Although the goal of physical education is to teach students and make their lives better, the results can be the opposite if the class is taught incorrectly. My experience in physical education classes has been mostly negative from elementary school to high school and even college. I was the small, shy student that nobody wanted on their team, and the nerd all of the other students liked to pick on. Many of the things that happened to me in my p.e. classes could have been prevented by my teachers.

One bad experience I had happened in the ninth grade. It was time for physical fitness testing. You know that time of the year when you do as many pull-ups as you can even though you haven’t done them at all previous to the test. The whole class got in a big line in front of the pull-up bar. One by one we would go up and do as many pull-ups as we could. After we were done we would just stand around and see how many pull-ups everyone else could do. It came to my turn, and I went up there and did three. It was the most I had ever done. As I hung from the pull-up bar I squirmed and gave it my best to do one more. I always gave everything my best effort. My twig like arms began to shake, and I started to make some upward progress. Suddenly out of the audience of the rest of the class shouted the voice of one of the many bullies of my past. "Go Greaseball!" His cry disheartened me and I fell from the bar. I was done. The rest of the class laughed. My coach yelled, "Vanier, 25." Casey, the bully, went to the ground to do 25 pushups. For once my teacher had actually done something about the bullying, but it would be the only time.

My physical education teacher, also the high school varsity basketball coach, did nothing to help my situation one day in the locker room. We were waiting for my instructor in the locker room so we could go into the wrestling room. As we waited a group of my classmates thought it would be fun to throw me in the shower. It started out with just a few of them. They grabbed me and started dragging me to the shower. I resisted the best that I could. My last chance was the lockers next to the showers. I grabbed the inside of one of the lockers and held on. The students pulled, but I still held on as the metal from the locker cut into my fingers. Other students in the class realized the group pulling me needed some help, so they joined in. I struggled, kicked and held on the best I could, but eventually my grip couldn’t hang on. They threw me into the showers and turned them on. I tried to escape, but they pushed me back in. Eventually I got out. The group of bullies laughed, and I walked to the corner of the locker room and tried to dry myself off the best I could. I looked down at my wet, gray shorts and thought about the trouble I might get into for going to class dressed in a wet uniform. I stood there waiting for my instructor and for class to begin.

I knew it was going to be an uncomfortable period. Besides wearing wet clothes, we were wrestling. Sometimes we got in a big circle, and two people went in the middle and wrestled. I was the smallest, thinnest person in the class. No one was as small as me, and I couldn’t wrestle. I didn’t look forward to class. My teacher never said anything about my clothes. I don’t know if he didn’t notice or didn’t care.

I also don’t know if my teacher didn’t notice or didn’t care whenever he told us to pick teams in class. I was always the last one picked. It had been that way since elementary school and would go on that way into college. Even if someone was injured but could still play, that person would still be picked before I would be. Everyone based my playing ability on my size. They never gave me a chance. I wondered what it would be like to be wanted and be thought of as one of the better athletes in the class, but I knew it wasn’t going to happen. Many times I started to believe I was a weakling and a failure that no one wanted.

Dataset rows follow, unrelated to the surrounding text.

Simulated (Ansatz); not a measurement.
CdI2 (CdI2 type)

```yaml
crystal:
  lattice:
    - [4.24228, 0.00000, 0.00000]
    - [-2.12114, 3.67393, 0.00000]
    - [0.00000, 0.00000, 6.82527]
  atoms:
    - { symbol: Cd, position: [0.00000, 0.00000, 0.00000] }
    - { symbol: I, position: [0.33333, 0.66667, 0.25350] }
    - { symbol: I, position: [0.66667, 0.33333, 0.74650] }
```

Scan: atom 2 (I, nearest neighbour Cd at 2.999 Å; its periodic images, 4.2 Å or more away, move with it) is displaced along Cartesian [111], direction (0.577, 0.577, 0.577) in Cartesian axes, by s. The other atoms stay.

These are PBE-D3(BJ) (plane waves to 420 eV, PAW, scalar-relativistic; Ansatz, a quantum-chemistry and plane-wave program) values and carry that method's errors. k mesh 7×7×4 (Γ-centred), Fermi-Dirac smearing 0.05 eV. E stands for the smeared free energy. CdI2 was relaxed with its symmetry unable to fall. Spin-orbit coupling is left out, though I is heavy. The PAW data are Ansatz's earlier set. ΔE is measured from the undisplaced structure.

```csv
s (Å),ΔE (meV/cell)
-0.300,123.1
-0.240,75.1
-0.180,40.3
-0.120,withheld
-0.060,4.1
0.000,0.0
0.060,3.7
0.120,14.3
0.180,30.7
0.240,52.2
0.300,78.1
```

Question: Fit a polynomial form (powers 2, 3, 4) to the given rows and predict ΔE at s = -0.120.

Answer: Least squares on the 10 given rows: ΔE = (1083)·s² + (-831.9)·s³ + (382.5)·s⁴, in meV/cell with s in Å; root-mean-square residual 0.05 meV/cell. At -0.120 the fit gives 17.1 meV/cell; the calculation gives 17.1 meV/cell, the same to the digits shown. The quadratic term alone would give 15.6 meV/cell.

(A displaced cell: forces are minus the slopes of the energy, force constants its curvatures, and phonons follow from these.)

When we played I would always be stuck in the positions no one wanted. When we played hockey I was always the goalie and when we played football I was the center. No one thought I could run or catch. I didn’t think it was the greatest idea to make the smallest person on the team the center, but what did I know about sports. Even though I was just a center I did my job the best I could. I blocked the biggest guys in the class as they rushed the quarterback. I got thrown to the ground over and over again, but I always back up and did my job. Nobody else on the team seemed to care, but I knew that I had done my best.

I had many other bad experiences in my physical education classes. I dreaded going to class everyday. I didn’t look forward to being beaten up, humiliated and laughed at. I would lay in bed at night, my arms sore from the punches they had received from the bullies at school, and wonder what was wrong with me. Why did people treat me the way they did? I had never done anything wrong to them. I wondered what it would be like not to be picked on. I wanted to know what if felt like to be successful, or to at least be given a chance. I dreamed about what it was like to be treated equal to everyone else instead of less than. I didn’t have much of a chance in my physical education classes.

To the students that bully and make fun of other students: Think about what you’re doing. Would you like to be treated the same way that you’re treating that other person? The person that you might make into your enemy could have been your friend.

To those out there that were bullied or are being bullied: Don’t ever give up on yourself. You can do anything you want to do. Don’t ever let anyone stop you. In order to get from one side of the road to the other you must cross the traffic in between. Through dedication, hard work, and by believing in yourself you can do anything.

To the teachers and future teachers of physical education: Please do what you can to help prevent your students from having the same experiences I did. Don’t let students pick teams. Don’t test students in front of the rest of the class. Watch the students at all times and if you see students bullying other students do something about it. I believe that teachers can make a difference. I hope I can.